Storying Sheffield

Researching Community Stories


A new initiative developed over the last year is the Researching Community Stories project. This involves undergraduate students undertaking research in a local inner-city neighbourhood to co-produce knowledge with residents and stakeholders about the functioning of diverse communities and in particular to build understandings about how and why such communities thrive (or sometimes don’t). The primary methodology being utilised is the co-production, collection and analysis of residents’ narratives about their own community – with partnership building and collaboration being central to the research. A central idea motivating the project is that to really understand communities, “deep” methods of enquiry need to be employed in which residents’ knowledge and insight into communities are accessed, heard, and disseminated, and that any such project has to work hard to reach people and groups who may have been less likely to contribute to more traditional consultation processes. The work, therefore, as with other Storying Sheffield initiatives, requires the building of sustained and respectful partnerships, and a genuine desire to work with and alongside, rather than on, a highly diverse range of individuals.

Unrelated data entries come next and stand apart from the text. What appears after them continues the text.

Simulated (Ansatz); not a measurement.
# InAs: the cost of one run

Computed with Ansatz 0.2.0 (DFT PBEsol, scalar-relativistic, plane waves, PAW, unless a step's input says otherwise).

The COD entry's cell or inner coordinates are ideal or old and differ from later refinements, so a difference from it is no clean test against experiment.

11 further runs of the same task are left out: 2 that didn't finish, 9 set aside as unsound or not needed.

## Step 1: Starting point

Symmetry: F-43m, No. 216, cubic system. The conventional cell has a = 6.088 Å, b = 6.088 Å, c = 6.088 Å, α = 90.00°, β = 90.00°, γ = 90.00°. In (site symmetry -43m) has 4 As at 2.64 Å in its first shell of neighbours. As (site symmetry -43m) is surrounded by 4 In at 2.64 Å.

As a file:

Students at Holt House school
Researching Community Stories was developed in response to the work of the previous High Sheriff of South Yorkshire, Andrew Coombe, who during his term of office brought a number of stakeholders together in order to build a means to answer these and other questions. Julie Kenny, the current High Sherriff, has continued supporting the project over her term of office. Brendan Stone and David Forrest from Storying Sheffield represented the University of Sheffield and, working with colleagues from the City Council, developed a number of means of collaborating with residents to elicit insight into and produce knowledge about the community’s needs and assets. Some initial research was undertaken in the Spring and Summer, chiefly in primary schools, in which children drew maps of their neighbourhoods and annotated these with stories which gave insight into how they felt about particular locations, services, and events. David and Brendan then developed a course for University students to lead the next stages of the research. Over the last few months, undergraduates have been taking this work forward in many different settings, and already a detailed picture is beginning to emerge of what residents consider to be the pressing issues, and the best assets, for their community. Students have also been actively developing their own research methodologies, while maintaining a critical and reflexive assessment of the progress of the project, with a sharp focus on questions of ethics, inclusion, and analysis.

Undertaking research at Woodseats Police station
As a teacher in the University, one of the many exciting things about Researching Community Stories is that the students’ work will not only end up on my desk but will also be fed to the stakeholders in the project (community centres, groups, and residents; the City Council; churches and mosques, etc), and used to inform actions and policies, and enhance and deepen understandings. It’s also inspiring to see the way in which students have embraced a very different form of learning, and met the challenges of taking part in a real-life research project. As with the original Storying Sheffield project, this course expects a lot from undergraduates, who have consistently demonstrated their willingness and ability to learn in new and often highly demanding ways.

At Roundabout youth housing charity
Last Friday, for the final seminar of the term, Andrew Coombe visited the students to see how they’d been getting on. The students put together an exhibition of their work, and talked with Andrew and other guests about the project and their findings. It was a lovely occasion, and the quality and quantity of the students’ work was excellent – sophisticated, insightful, and creative. They have also contributed a great deal of knowledge about the best way to run such a research project, and this will inform its further implementation and development.

Andrew Coombe, former High Sherriff of South Yorkshire, talks with students Ellie and Sophia
Researching Community Stories continues next term with a new group of students, and there will be a handover event in February at which this term’s cohort share their findings with the new recruits. Julie Kenny and Andrew Coombe will be there, as will people from the City Council and the community who have worked on the project. We will be publishing findings and stories on this website and at public events as the work progresses, and also producing a ‘toolkit’ to be used for developing similar projects in different locations. Watch this space!